Red Hat Bugzilla – Bug 837296
inverted index: reduce size of postings file
Last modified: 2012-07-03 17:41:29 EDT
Description of problem:
The postings file of the reverted index (eg cscope.po.out) can get quite big, especially on 64 bits machine.
Version-Release number of selected component (if applicable):
Steps to Reproduce:
1. git ls-files "*.[ch]" | cscope -bqkv -i-
$ ls -1s --block-size=1 cscope.*
$ ls -1s --block-size=1 cscope.*
(This output is actually fake).
0) This test was done with a very recent git repository of the Linux kernel. It contains 31384 .c and .h files.
1) The postings file consists of 18452992 entries of 24 bytes (on x86_64). I'll attach a script that simply prints these entries. It turns out there are a lot of duplicate entries.
perl postings.pl cscope.po.out | sort -u | wc -l
So if we (somehow) managed to filter these duplicate entries at build time we save ((18452812 - 10904488) * 24 =) 181159776 bytes (ie, almost 180 MB).
2) A posting entry has this format (on x86_64):
offset name size description
0 line 8 offset into cscope.out db of (ascii) line number
8 func 8 offset into cscope.out db of function name (or zero)

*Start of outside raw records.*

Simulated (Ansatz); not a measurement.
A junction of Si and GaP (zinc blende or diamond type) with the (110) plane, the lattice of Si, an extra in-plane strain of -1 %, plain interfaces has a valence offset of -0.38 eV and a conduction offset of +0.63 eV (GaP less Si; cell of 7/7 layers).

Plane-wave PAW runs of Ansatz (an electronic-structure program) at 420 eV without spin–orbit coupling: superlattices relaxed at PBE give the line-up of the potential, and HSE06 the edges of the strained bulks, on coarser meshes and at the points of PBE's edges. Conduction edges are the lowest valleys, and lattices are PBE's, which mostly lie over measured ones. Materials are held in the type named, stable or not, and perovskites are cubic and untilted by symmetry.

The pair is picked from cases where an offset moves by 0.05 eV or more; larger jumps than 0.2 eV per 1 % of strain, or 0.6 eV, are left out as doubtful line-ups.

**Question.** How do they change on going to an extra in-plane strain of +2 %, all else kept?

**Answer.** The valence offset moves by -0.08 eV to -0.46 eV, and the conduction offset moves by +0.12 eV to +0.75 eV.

16 path 3 index into cscope.out db list of filepaths (zero based)
19 mark 1 cscope specific mark (at least 0x20, ' ')
20 4 padding
For cscope.out db's smaller than 4 GB the line and func values fit in 4 bytes. This means that half of a posting entry is either empty or padding. I assume most cscope.out db's will be smaller than 4 GB (the db's for over 10 kernel trees fit in that size). Switching to 12 byte posting entries would save in my example (18452812 * 12 =) about 220 MB. (No surprise there.)
Both ideas combined save over 300 MB here.
3) ENOPATCH. Would it worthwhile to further explore one or both of these ideas?
Created attachment 595944 [details]
simple parser of inverted index postings file
Usage: perl postings.pl cscope.po.out
Do you know why there are duplicate entries in the cscope db to begin with? It seems if there truly are duplicate entries it would be worth getting rid of them.
As for the file format, I'm really hesitant to change that. Even if we can fit the offsets into fewer bytes, we can't safely do that, as we would have to then introduce the concept of a variable format, dependent on file size, and that just sounds like a mess that isn't really worth dealing with.
The duplicate entries we should probably pursue though.
(In reply to comment #2)
> Do you know why there are duplicate entries in the cscope db to begin with?
> It seems if there truly are duplicate entries it would be worth getting rid
> of them.
0) I should have finished a parser for the index file (ie, cscope.in.out) before opening an issue. I'll be using this comment as a public notebook to make that clear.
1) The index file is basically a list of all terms in the cscope database (the number of terms in that list equals the ascii digit following the "-q" in the cscope db header line). Each of these terms in the index file is matched to an offset into the postings file and a count of posts for that term. Ie, the term is apparently linked to a number of consecutive posts and so the posts in the posting file are grouped by term.
2) Now, as I elaborated in an earlier comment, each post links to one or two offsets and one sourcefile in the cscope db: the line number offset, optionally a function name offset, and the sourcefile name.
3) Given this structure (term in index file, pointing to one or more posts in posting file, each pointing to one or two offsets and one filename in the cscope db) duplicate entries in the posting file are to be expected. I haven't bothered to check anymore, but if one takes a line like
foo.c:24: bar = baz * 8;
that should lead to two posting entries, one for bar and one for baz, containing identical offsets, filename, and "mark".
4) Summary: identical entries in the posting file should be expected.
> As for the file format, I'm really hesitant to change that. Even if we can
> fit the offsets into fewer bytes, we can't safely do that, as we would have
> to then introduce the concept of a variable format, dependent on file size,
> and that just sounds like a mess that isn't really worth dealing with.
5) Your call. I guess the code for handling a cscope db that somehow crosses the 4 GB size boundary would be rather tricky. Unless I can come up with a patch I won't bring up this issue again.
6) Thanks for your time and especially for asking the right question. I'll CLOSE this as NOTABUG.